A movie log formerly known as Bookishness / By Charles Matthews

"Dazzled by so many and such marvelous inventions, the people of Macondo ... became indignant over the living images that the prosperous merchant Bruno Crespi projected in the theater with the lion-head ticket windows, for a character who had died and was buried in one film and for whose misfortune tears had been shed would reappear alive and transformed into an Arab in the next one. The audience, who had paid two cents apiece to share the difficulties of the actors, would not tolerate that outlandish fraud and they broke up the seats. The mayor, at the urging of Bruno Crespi, explained in a proclamation that the cinema was a machine of illusions that did not merit the emotional outbursts of the audience. With that discouraging explanation many ... decided not to return to the movies, considering that they already had too many troubles of their own to weep over the acted-out misfortunes of imaginary beings."
--Gabriel García Márquez, One Hundred Years of Solitude

Friday, September 15, 2017

Eternal Sunshine of the Spotless Mind (Michel Gondry, 2004)

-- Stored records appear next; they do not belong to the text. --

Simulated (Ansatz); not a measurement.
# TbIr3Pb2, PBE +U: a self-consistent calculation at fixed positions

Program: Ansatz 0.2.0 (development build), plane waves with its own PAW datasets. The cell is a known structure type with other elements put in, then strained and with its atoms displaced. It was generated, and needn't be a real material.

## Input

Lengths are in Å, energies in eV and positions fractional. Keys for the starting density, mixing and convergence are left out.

Jim Carrey and Kate Winslet in Eternal Sunshine of the Spotless Mind
Joel Barish: Jim Carrey
Clementine Kruczynski: Kate Winslet
Patrick: Elijah Wood
Stan: Mark Ruffalo
Mary: Kirsten Dunst
Dr. Mierzwiak: Tom Wilkinson

Director: Michel Gondry
Screenplay: Charlie Kaufman, Michel Gondry, Pierre Bismuth
Cinematography: Ellen Kuras
Production design: Dan Leigh
Film editing: Valdís Óskarsdóttir
Music: Jon Brion

I have a sneaky feeling that there's less to Eternal Sunshine of the Spotless Mind than meets the eye. That it is nothing more than a romantic drama tricked out with intricate storytelling devices like misleading cuts and deceptive flashbacks and an overlay of sci-fi. The story of the affair of two misfits, the morose Joel Barish and the eccentric Clementine Kruczynski, has been told before. How far, for example, are Joel and Clementine from C.C. Baxter and Fran Kubelik in Billy Wilder's The Apartment (1960)? The course of true love never did run smooth, but Eternal Sunshine doubles down on that premise, putting Joel and Clementine through the bumpy paces twice, leaving us to ponder if Michel Gondry, Charlie Kaufman, et al. are telling us that their mismatched couple were meant to be together no matter what. Did Joel and Clementine split prematurely, rushing into the radical solution of erasing themselves from each other's memories, when instead if they had stuck it out they could have resolved their differences less drastically? No matter, because Eternal Sunshine is so efficiently and originally accomplished that we can overlook the conventional situation that is masked by so much cleverness. It is certainly the peak of Jim Carrey's boom-or-bust career, Kate Winslet demonstrates once again how invaluable she is as an actress, and the supporting cast is made up of top-caliber actors. I suspect that the film owes more to the fertile imagination of Charlie Kaufman, who won an Oscar for it (along with Gondry and Pierre Bismuth), and film editor Valdís Oskarsdóttir than to Gondry's direction -- he has yet to make another film as impressive as this one.